A class of graphs *C* is
monadically stable if for any unary expansion *Ĉ* of *C*, one cannot interpret, in
first-order logic, arbitrarily long linear orders in graphs from *Ĉ*. It is known that nowhere dense
graph classes are monadically stable; these encompass most of the
studied concepts of sparsity in graphs, including graph classes that
exclude a fixed topological minor. On the other hand, monadic stability
is a property expressed in purely model-theoretic terms and hence it is
also suited for capturing structure in dense graphs.

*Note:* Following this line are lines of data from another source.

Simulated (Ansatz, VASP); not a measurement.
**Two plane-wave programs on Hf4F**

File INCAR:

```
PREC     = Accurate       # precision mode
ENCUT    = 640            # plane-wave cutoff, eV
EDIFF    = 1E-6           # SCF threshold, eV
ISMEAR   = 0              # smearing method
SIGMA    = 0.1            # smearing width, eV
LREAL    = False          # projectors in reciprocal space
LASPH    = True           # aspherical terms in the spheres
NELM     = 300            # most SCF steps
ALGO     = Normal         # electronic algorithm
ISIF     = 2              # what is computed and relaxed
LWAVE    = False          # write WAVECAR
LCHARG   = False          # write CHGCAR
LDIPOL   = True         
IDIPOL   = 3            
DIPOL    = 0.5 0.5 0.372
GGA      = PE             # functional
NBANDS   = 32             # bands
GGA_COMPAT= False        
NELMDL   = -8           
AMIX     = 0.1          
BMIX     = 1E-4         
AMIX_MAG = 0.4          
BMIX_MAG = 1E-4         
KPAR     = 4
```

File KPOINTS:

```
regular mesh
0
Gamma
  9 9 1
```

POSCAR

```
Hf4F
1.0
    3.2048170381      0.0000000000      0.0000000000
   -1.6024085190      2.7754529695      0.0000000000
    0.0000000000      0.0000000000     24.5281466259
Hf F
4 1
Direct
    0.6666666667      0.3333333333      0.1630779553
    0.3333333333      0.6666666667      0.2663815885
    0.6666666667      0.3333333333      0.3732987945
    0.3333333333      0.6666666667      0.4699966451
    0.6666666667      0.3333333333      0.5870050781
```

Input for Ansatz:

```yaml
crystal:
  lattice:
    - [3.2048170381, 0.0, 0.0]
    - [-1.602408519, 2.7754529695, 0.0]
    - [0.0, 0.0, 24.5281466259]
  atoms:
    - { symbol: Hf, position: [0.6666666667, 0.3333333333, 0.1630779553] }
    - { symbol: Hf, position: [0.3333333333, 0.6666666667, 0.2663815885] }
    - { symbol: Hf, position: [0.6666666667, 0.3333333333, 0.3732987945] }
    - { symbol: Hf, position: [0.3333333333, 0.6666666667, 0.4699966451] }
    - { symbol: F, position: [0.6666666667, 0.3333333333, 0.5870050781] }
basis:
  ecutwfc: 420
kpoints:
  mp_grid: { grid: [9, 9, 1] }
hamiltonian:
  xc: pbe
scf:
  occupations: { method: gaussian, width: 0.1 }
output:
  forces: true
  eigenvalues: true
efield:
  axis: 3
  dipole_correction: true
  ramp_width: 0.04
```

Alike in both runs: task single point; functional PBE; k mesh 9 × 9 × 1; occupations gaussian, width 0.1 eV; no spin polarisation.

For several years, it has been suspected that one can create a structure theory for monadically stable graph classes that mirrors the theory of nowhere dense graph classes in the dense setting. During this talk I will give a characterization of monadic stability through the Flipper game: a combinatorial game on a graph played by Flipper, who in each round can complement the edge relation between any pair of vertex subsets, and Connector, who in each round localizes the game to a ball of bounded radius. This is an analog of the Splitter game, which characterizes nowhere dense classes of graphs (Grohe, Kreutzer, and Siebertz, J.ACM'17).

This is based on joint work with J. Gajarský, N. Mählmann, R. McCarty, P. Ohlmann, M. Pilipczuk, S. Siebertz, M. Sokołowski, and S. Toruńczyk.